Gjerde’s secret weapon? Like most of us, he still dries the filets with paper towels before they’re seasoned, but as the pan pre-heats in the wood-fired oven, he also uses the back of a chef’s knife to literally squeegee the fish’s skin.

Like a car’s windshield wiper, the blade’s flat surface physically presses out any residual wetness, giving way to a near bone-dry piece of fish and that golden crispy goodness we were looking for in the first place. Simply eyeing at the knife’s edge will tell you if you’ve swiped enough. (Is it still slick? Keep going.) Just be careful not to puncture or cut the fish’s skin.

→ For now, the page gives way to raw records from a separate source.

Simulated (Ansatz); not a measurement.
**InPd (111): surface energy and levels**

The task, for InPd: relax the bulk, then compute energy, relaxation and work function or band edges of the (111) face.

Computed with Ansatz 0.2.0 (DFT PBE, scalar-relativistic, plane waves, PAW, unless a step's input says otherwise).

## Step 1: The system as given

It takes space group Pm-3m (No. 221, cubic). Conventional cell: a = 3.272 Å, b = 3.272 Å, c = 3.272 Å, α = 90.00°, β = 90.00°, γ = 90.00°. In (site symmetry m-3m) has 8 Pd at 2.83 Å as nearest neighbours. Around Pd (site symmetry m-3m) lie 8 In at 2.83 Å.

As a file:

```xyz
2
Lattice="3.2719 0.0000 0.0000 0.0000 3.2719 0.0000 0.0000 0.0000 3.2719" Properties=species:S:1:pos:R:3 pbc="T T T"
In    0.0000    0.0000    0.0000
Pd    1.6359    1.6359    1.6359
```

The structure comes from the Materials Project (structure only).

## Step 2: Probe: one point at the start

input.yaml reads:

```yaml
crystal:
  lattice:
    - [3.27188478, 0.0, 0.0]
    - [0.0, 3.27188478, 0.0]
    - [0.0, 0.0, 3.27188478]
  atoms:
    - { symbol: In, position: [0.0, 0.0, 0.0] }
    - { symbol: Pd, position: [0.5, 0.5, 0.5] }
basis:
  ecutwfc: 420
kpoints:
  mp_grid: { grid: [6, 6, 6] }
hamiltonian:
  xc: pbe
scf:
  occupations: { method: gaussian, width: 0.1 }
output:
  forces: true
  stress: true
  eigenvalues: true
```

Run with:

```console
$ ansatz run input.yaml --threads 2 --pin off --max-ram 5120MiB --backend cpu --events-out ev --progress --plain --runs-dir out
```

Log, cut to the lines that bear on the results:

From there, the process is largely foolproof, says Gjerde, and equally so for home cooks, whose conventional ovens top out at 500 degrees, still an ideal temperature for roasting fish. After the cast iron is pre-heated—which takes only about five minutes in Spike’s kitchen, or 10 to 15 minutes in ours—he pours an eighth of an inch of oil into the bottom before carefully adding the filets and returning the pan to the oven. 

“For us, from there, the whole process takes only about eight minutes—four to five minutes, skin-side down, then turned, very carefully, and finished, skin-side up,” says Gjerde, who serves the rockfish with a seasonal succotash made using essentially the same process in the same pan with the same heat—another simple ode to Maryland summer, and Chesapeake terroir. “That’s it, and it’s just going to be beautiful.”